Coaching brings with it dynamic thinking constructs together with its own unique language, buzz words and vocabulary.

Learning the language is a great way to get acquainted with coaching, whether you’re about to coach or whether you’re preparing for your first chemistry meeting with your preferred coach. 

These definitions are my own with adaptations from Drs Skiffington and Zeus, (The Behavioral Coaching Institute) which I use most often in my work.

Authenticity: living an authentic life involves striving to determine life’s meaning, seeking purpose in life and living according to one’s own chosen values

Behavior: any measurable response of an individual, including anything the individual does, says or feels in response to external or internal events. 

Congruence: a state of being in which the individual is integrated, authentic, spontaneous and self-disclosing.

Defense mechanism: an enduring pattern of protective behavior, the purpose of which is to protect the individual against the awareness of something that provokes anxiety.  Some defenses are unconscious, while others are conscious.  Furthermore, some defenses are limiting, while others are positive.

Learning: a relatively permanent change in a person’s behavior due to experience

Re-framing: a technique that helps us to redefine unpleasant situations or events, thereby making these situations easier to manage

Reinforcement: an event that, when presented following a behavior, causes the behavior to increase or  decrease in frequency.  Positive reinforcement, synonymous with reward, increases the likelihood of the behavior occurring again.

ROE:    Return on Expectations involves the coach, client and coachee identifying and agreeing on expectations, including the “critical success factors” that the coaching program will meet.

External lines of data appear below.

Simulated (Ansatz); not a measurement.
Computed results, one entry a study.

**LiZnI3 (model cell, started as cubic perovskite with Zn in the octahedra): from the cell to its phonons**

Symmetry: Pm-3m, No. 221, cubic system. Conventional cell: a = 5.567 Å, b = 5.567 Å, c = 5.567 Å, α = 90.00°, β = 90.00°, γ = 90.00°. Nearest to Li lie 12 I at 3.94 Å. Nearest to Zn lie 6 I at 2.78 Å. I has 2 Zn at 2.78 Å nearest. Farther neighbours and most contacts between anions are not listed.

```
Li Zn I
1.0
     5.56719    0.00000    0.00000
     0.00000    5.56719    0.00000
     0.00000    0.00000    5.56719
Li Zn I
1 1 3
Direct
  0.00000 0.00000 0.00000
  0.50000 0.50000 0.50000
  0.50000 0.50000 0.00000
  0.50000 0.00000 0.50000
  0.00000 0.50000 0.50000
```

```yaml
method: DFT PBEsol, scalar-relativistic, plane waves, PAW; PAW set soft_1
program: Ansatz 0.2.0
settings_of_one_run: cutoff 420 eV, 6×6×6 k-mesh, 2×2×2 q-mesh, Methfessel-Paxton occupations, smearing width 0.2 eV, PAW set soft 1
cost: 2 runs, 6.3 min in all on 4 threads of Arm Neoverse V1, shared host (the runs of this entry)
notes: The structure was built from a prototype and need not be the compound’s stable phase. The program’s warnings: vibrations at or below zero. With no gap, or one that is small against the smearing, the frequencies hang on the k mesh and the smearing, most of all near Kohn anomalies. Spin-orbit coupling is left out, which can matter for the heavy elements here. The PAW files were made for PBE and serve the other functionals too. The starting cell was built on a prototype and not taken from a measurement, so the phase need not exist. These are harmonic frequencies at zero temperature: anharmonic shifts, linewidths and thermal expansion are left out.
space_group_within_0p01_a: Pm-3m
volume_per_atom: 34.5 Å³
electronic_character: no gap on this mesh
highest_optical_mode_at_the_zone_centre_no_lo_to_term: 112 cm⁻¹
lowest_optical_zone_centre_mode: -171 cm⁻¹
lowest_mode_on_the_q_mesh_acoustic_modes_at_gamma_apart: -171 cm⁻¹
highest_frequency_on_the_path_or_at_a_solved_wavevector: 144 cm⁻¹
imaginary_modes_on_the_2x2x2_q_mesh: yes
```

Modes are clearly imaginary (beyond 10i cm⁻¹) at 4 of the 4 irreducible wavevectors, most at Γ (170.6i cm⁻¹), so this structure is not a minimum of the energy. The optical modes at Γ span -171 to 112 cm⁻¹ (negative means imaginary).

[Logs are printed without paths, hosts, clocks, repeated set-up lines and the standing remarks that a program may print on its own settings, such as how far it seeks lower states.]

Self- antecedent instructions: statements we make to ourselves that describe, direct or guide the behavior we will perform  They can affect our performance positively of negatively

Self-Observation: systematically observing one’s own behavior over time, on several occasions in an ongoing manner

Self-Regulation: the individual’s ability to recognize, direct and modulate her or his own thoughts, feelings and behavior.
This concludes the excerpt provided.